Introduction to Process Control, Second Edition provides a bridge between the traditional view of process control and the current, expanded role by blending conventional topics with a broader perspective of more integrated process operation, control, and information systems. Updating and expanding the content of its predecessor, this second edition addresses issues in today's teaching of process control.

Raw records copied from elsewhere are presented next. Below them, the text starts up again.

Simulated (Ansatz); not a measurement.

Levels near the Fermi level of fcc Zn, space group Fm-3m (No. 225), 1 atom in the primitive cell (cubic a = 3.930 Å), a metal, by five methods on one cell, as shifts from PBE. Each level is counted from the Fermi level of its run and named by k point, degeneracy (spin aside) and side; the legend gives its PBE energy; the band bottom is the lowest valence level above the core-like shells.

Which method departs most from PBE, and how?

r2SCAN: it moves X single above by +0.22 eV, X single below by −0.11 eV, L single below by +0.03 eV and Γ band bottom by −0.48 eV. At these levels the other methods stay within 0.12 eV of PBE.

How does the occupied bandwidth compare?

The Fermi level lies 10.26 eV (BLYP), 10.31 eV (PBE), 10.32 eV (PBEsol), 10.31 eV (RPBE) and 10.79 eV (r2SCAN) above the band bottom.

Teaching & Learning Principles








Presents a concept first followed by an example, allowing students to grasp theoretical concepts in a practical manner
Uses the same problem in each chapter, culminating in a complete control design strategy
Includes 50 percent more exercises





Content




Defines the traditional and expanded roles of process control in modern manufacturing
Introduces the link between process optimization and process control (optimizing control), including the effect of disturbances on the optimal plant operation, the concepts of steady-state and dynamic backoff as ways to quantify the economic benefits of control, and how to determine an optimal transition policy during a planned production change
Incorporates an introduction to the modern architectures of industrial computer control systems with real case studies and applications to pilot-scale operations
Discusses the expanded role of process control in modern manufacturing, including model-centric technologies and integrated control systems
Integrates data processing/reconciliation and intelligent monitoring in the overall control system architecture





Web Resource
The book's website offers a user-friendly software environment for interactively studying the examples in the text. The site contains the MATLAB (R) toolboxes for process control education as well as the main simulation examples from the book. Access the site through the authors' websites at www.pseonline.net and www.chms.ucdavis.edu/research/web/pse/ahmet/





Drawing on the authors' combined 50 years of teaching experiences, this classroom-tested text is designed for chemical engineering students but is also suitable for industrial practitioners who need to understand key concepts of process control and how to implement them. The authors help readers see how traditional process control has evolved into an integrated operational environment used to run modern manufacturing facilities.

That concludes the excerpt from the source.